Stock exchanges should neither list nor make supernormal profits, according to a report prepared by a committee under the chairmanship of former Reserve Bank of India governor Bimal Jalan.
The report was made public on the website of the Securities and Exchange Board of India on Tuesday.
The National Stock Exchange (NSE) made a net profit of Rs613.77 crore last fiscal, while the Bombay Stock Exchange (BSE) reeled in Rs231.58 crore, according to information on their websites.
The recommendations take into account the feedback of three national and two regional exchanges in addition to 24 other entities including investor associations, brokers and depositories.
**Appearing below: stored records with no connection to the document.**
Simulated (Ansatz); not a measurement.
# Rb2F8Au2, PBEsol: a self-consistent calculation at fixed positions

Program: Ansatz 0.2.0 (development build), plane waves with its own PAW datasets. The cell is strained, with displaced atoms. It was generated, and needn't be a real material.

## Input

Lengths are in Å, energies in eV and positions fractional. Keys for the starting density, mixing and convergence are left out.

It has also set norms for the compensation of exchange heads while limiting the role that trading members could play in the involvement of the boards of exchanges.
The compensation of Ravi Narain, MD of the NSE, was Rs6.6 crore last fiscal, while that of Chitra Ramakrishna, the joint MD of the exchange, was Rs4.4 crore.
Madhu Kannan, managing director and chief executive officer of the BSE, has a package of Rs.1.6 crore, as did Joseph Massey, MD and CEO of MCX Stock Exchange.
The Jalan Committee report said all market infrastructure institutions (MIIs) including stock exchanges should be made to follow the disclosures and corporate governance requirements of the listing agreement applicable to listed companies.
However, “the committee is not in favor of permitting listing of MIIs”, the report said, citing conflict of interest.
Additionally, an exchange should not become a vehicle for attracting speculative investments, it said.
Both the BSE and the NSE have suggested that they are exploring the possibility of listing themselves.
Stock exchange subsidiaries, too, may not get a chance to hit the bourses without seeking prior Sebi approval.
If an entity ‘is substantially owned (i.e. 24% or more of equity capital) by that stock exchange or by an MII in which that stock exchange holds shares, then such entity shall seek prior approval from Sebi before listing. ‘
The report also brings in the concept of anchor investors for MIIs consisting of domestic institutions with a net worth of at least Rs1,000 crore and which fall under the definition of public financial institutions or banking companies as defined by the Companies Act and the Banking Regulations Act, respectively.
Anchor investors can hold up to 24% of the total equity of the exchange, along with persons acting in concert.
Every anchor institutional investor will have to bring down its holding to 15% or less in ten years from the time it is recognised as an anchor.
All anchor investors together can hold no more than 49% of an exchange.
The report recommends that a cap be placed on the maximum profits that the shareholders of the MII can enjoy.
Any profits above such limits should be transferred to funds towards ensuring settlement guarantees and investor protection.
The compensation of key management personnel, including such as executive directors or chief executive officers, should be determined after giving due regard to the industry standards for the same, the report said.
At various points in time, there has been dissent expressed in the media over the pay packages of exchange officials which run into eight figures.
These had been justified by some quarters on the basis of the performance of the bourse as a business entity.
According to the report, increments for such executives should be fixed and not include any variable component linked to the performance of the entity. It should also not include any stock options in the MII.
The report also took another step towards removing the influence of trading members, who earlier exerted much influence over exchange operations in the days before demutualisation.
The board of these institutions should not include any trading or clearing members. The number of public interest directors should have an equal number of shareholder directors.
The report recommends the formation of an advisory committee consisting of trading members to make use of their practical experience while maintaining governance standards.